I was talking to someone recently, asking about their investing. “I have a Roth IRA, so I’m good.” They said. While it is certainly good to have a Roth IRA opened and be putting money in it, there are at least 2 common mistakes I see people making when they open a Roth IRA account.
The first is not investing the money. Many people open a Roth IRA, send money to the account and that is it. They forget a very important step. That step is picking a fund to actually invest the money in. If the money is not invested you could be missing out on 9% or more a year in investment gains. If you have $10,000 in the account that’s missing out of $900 a year!
The second thing that people do is invest in the wrong funds. When I say “wrong” I mean expensive to own funds. There are many funds that are expensive to own.
Funds can have a front load.
Funds can have a high expense ratio.
Funds can have high turnover in an actively managed fund.

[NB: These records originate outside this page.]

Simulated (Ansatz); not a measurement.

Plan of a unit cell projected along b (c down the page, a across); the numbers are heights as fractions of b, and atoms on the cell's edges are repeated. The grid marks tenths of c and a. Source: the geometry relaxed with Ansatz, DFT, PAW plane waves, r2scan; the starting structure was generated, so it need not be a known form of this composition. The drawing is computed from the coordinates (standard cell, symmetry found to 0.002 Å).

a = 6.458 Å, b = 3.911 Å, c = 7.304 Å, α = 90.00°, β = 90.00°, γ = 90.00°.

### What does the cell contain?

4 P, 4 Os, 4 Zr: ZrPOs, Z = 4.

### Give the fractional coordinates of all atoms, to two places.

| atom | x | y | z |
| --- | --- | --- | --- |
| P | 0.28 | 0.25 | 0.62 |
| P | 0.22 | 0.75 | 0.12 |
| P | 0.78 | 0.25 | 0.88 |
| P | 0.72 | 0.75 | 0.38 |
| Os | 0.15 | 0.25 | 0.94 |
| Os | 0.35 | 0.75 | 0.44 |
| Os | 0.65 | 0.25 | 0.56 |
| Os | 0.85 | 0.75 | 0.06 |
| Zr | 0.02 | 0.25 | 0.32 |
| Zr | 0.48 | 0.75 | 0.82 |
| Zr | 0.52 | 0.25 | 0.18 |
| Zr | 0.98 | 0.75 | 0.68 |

Funds can be poorly managed for taxes.
Funds can be poorly managed.
When you are picking a fund for your Roth IRA, you want to make sure you pick an index fund with a low expense ratio. Avoid index funds which have high expense ratios, of which there are also some available from bad managers!
You also want to make sure you pick the correct index fund as far as where in the world you are investing. Do you want exposure to Large Capitalization funds?
International funds?
Emerging markets funds?
REITS?
Bonds?
Be aware of these 2 pitfalls when investing in your Roth IRA or any account.